|
|
Generate Income Trade Options 
The Bull Put Spread is one of the easiest spreads to understand, yet it is one of the most profitable option trades. As we know a spread trade can always be better than a lame outright option trade! The Bull Put Spread option strategy, is a vertical spread and consists of two legs, (it requires two option trades), and even though we are dealing with Put options, we are in fact bullish on the stock. Because overall we expect to profit from a price drop and be in the market as option sellers! The objective of the Bull Put Spread is to profit from small to moderate underlying stock price movement, which is quite interesting since we can often identify stocks that will almost certainly move higher.
Choosing a stock, to use in implementing the Bull Put Spread
Generally, we are looking for medium to highly priced stocks, that have the potential to go either up or down, at least from the marker makers’ perspective… The more risky they view the stock situation the higher the Put options will be priced, and the more premium you will collect as a seller!

Some traders use RSI and MACD, personally I use the CCI indicator, notice the green arrows on CCI. They tell you that a crossover above the -100 line has happened and that the stock has a much, much greater probability to go up than down! Luckily the market makers option pricing software doesn’t know this, or just doesn’t care, it still treats this as a 50-50 probability event, hence offering expensive Put options that we can sell. So the idea of the Bull Put Spread is to create a vertical spread as follows: (Remember what vertical means: same expiry dates, different strike prices) We find one ITM Put option, that we believe will easily become OTM as the stock rallies, we sell this ITM Put, while at the same time we buy another OTM Put option that is just one or two strike prices lower! The second Put, being OTM will be a lot cheaper!
Example trade:
Suppose that ABC stock trades at $43, and we see the following Put options, June 40 Put going for $100 (OTM), and June 45 Put going for $300 (ITM). As you can see the ITM June 45 Put is 3 times more expensive, but we believe that the technical status of the stock suggests a rally will take place soon, large enough to make June 45 become OTM! Therefore we sell the June 45, and buy the June 40, so we get paid $300 and spend $100 respectively, the total cost for this Bull Put Spread is $200. And if the stock does rally big, both of these Put options will expire worthless, leaving a net profit of $200!

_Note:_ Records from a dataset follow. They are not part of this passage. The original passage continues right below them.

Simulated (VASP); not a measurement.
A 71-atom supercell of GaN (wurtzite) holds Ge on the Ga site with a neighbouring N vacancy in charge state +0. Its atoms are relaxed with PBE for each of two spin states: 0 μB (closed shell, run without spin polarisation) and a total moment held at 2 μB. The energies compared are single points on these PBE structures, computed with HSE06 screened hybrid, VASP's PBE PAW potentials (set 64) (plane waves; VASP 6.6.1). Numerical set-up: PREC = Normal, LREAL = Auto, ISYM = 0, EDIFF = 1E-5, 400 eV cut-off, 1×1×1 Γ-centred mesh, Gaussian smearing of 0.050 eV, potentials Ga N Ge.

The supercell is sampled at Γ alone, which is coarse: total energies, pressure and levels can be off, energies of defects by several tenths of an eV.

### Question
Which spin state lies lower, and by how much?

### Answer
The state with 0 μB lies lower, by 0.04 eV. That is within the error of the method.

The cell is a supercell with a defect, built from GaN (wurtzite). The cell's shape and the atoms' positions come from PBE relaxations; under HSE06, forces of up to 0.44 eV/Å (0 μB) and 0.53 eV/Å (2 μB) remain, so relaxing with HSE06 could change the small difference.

It doesn’t look impressive on the profit curve picture, and that’s another mistake option traders make, they completely ignore the probability of the trade going well. If done correctly, and by using deep judgement analysis on the charts, the Bull Put Spread can have a winning ratio of more than 80%. And as a rule of thumb, I personally don’t wait for more than 3 market days for the stock to make the move, if 3 days pass and the stock doesn’t rally, I’d better off closing the trade at a much smaller loss. But even at the maximum loss of say $300, like in this case, with an 80% success rate it means that you can lose $600, and make $1600 over 10 trades!